Problem Statement: Find the Euler Integrating Factor h(y) for a non-linear 1st order ODE for the particular case where we assume hxN=0

Two conditions must be satisfied in order for a nonlinear 1st order ODE to be exact.

The first condition is that $F(x,y,y')=0$  must be in the form $M(x,y)+N(x,y)y'=0$

The second condition is that $M_{y}=N_{x}$ . This example will show how to satisfy the second condition.

Start with equation $M(x,y)+N(x,y)y'=0$  which already satisfies the first condition.

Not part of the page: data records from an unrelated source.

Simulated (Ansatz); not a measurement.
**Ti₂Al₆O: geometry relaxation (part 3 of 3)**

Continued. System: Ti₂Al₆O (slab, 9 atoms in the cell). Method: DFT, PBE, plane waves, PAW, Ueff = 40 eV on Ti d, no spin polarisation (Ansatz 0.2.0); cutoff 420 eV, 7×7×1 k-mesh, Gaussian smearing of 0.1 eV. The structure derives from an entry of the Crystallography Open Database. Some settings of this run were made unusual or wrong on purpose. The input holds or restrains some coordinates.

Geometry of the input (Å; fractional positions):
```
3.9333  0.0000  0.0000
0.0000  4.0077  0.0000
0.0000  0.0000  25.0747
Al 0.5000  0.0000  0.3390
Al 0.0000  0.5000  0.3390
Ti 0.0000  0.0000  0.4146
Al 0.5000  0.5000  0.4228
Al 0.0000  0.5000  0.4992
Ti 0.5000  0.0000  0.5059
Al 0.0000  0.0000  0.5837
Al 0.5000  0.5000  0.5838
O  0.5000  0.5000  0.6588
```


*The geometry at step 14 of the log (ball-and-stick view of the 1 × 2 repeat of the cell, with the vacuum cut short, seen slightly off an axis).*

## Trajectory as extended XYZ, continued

If we assume the equation is not exact we can multiply it by an unkown factor $h(x,y)$  (Euler Integrating Factor) to attempt to find a factor that will make the equation exact.

The equation becomes:

$h(x,y)[M(x,y)dx+N(x,y)dy]=0$

$(hM)dx+(hN)dy=0,where\ hM={\overline {M}},and\ hN={\overline {N}}$

${\overline {M}}_{y}=(hM)_{y}=h_{y}M+hM_{y}$

${\overline {N}}_{x}=(hN)_{y}=h_{x}N+hN_{x}$

Set ${\overline {M}}_{y}={\overline {N}}_{x}$  and rearrange,

$h_{x}N-h_{y}M+h(N_{x}-M_{y})=0$

To solve for $h_{y}$  we will let $h_{x}N=0$  which implies that $h_{x}=0$  since $M\neq 0$

$-h_{y}M+h(N_{x}-M_{y})=0$ , rearrage terms

${h_{y} \over h}dy={1 \over M}(N_{x}-M_{y})$  take the integral of both sides,

$\int {h_{y} \over h}dy=\int {1 \over M}(N_{x}-M_{y})dy$

If the right hand side of the integral is only a function of y then it can be written as $g(y)$

${1 \over M}(N_{x}-M_{y})=g(y)$

$ln\mid h\mid =\int g(y)dy$

$h(y)=exp\int _{}^{y}g(s)ds$

You have lost a negative sign in your expression for $g(y)$ --Egm6321.f09.TA 02:38, 28 September 2009 (UTC)

## Problem 2

Problem Statement: Given the Non-homogeneous linear 1st order ODE with VC $y'+{1 \over x}y=x^{2}$  show the steps to obtain $y={x^{3} \over 4}+{C \over x}$  where C=Const.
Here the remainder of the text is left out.